It is a feature of this invention, that it has been found that this catalyst residue may be employed as the so-called soluble/miscible molybdenum catalyst in the hydroconversion of heavy oils--and that when so employed, it permits attainment of unexpected advantages.
As is well known to those skilled in the art, the petroleum refiner wishes to convert high boiling fractions such as vacuum resid to lower boiling fractions which are of higher value and more readily handleable and/or marketable. Illustrative of the large body of prior art patents incorporated herein by reference) directed to this problem are the following:
U.S. Pat. No. 4,579,646 discloses a bottoms visbreaking hydroconversion process wherein hydrocarbon charge is partially coked, and the coke is contacted within the charge stock with an oil-soluble metal compound of a metal of Group IV-B, V-B, VII-B, or VIII to yield a hydroconversion catalyst.
U.S. Pat. No. 4,724,069 discloses hydrofining in the presence of a supported catalyst bearing a VI-B, VII-B, or VIII metal on alumina, silica, or silica-alumina. There is introduced with the charge oil, as additive, a naphthenate of Co or Fe.
U.S. Pat. No. 4,567,156 discloses hydroconversion in the presence of a chromium catalyst prepared by adding a water-soluble aliphatic polyhydroxy compound (such as glycerol) to an aqueous solution of chromic acid, adding a hydrocarbon thereto, and heating the mixture in the presence of hydrogen sulfide to yield a slurry.
U.S. Pat. No. 4,564,441 discloses hydrofining in the presence of a decomposable compound of a metal (Cu, Zn, III-B, IV-B, VI-B, VII-B, or VIII) mixed with a hydrocarbon-containing feed stream; and the mixture is then contacted with a "suitable refractory inorganic material" such as alumina.

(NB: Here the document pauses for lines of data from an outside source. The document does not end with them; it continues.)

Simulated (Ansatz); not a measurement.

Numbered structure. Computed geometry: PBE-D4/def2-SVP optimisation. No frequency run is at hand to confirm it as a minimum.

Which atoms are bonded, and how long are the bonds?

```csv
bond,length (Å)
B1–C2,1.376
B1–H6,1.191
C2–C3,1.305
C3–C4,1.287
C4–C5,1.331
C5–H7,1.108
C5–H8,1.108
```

U.S. Pat. No. 4,557,823 discloses hydrofining in the presence of a decomposable compound of a IV-B metal and a supported catalyst containing a metal of VI-B, VII-B, or VIII.
U.S. Pat. No. 4,557,824 discloses demetallization in the presence of a decomposable compound of a VI-B, VII-B, or VIII metal admitted with the charge and a heterogeneous catalyst containing a phosphate of Zr, Co, or Fe.
U.S. Pat. No. 4,551,230 discloses demetallization in the presence of a decomposable compound of a IV-B, V-B, VI-B, VII-B, or VIII metal admitted with the charge and a heterogeneous catalyst containing NiAsx on alumina.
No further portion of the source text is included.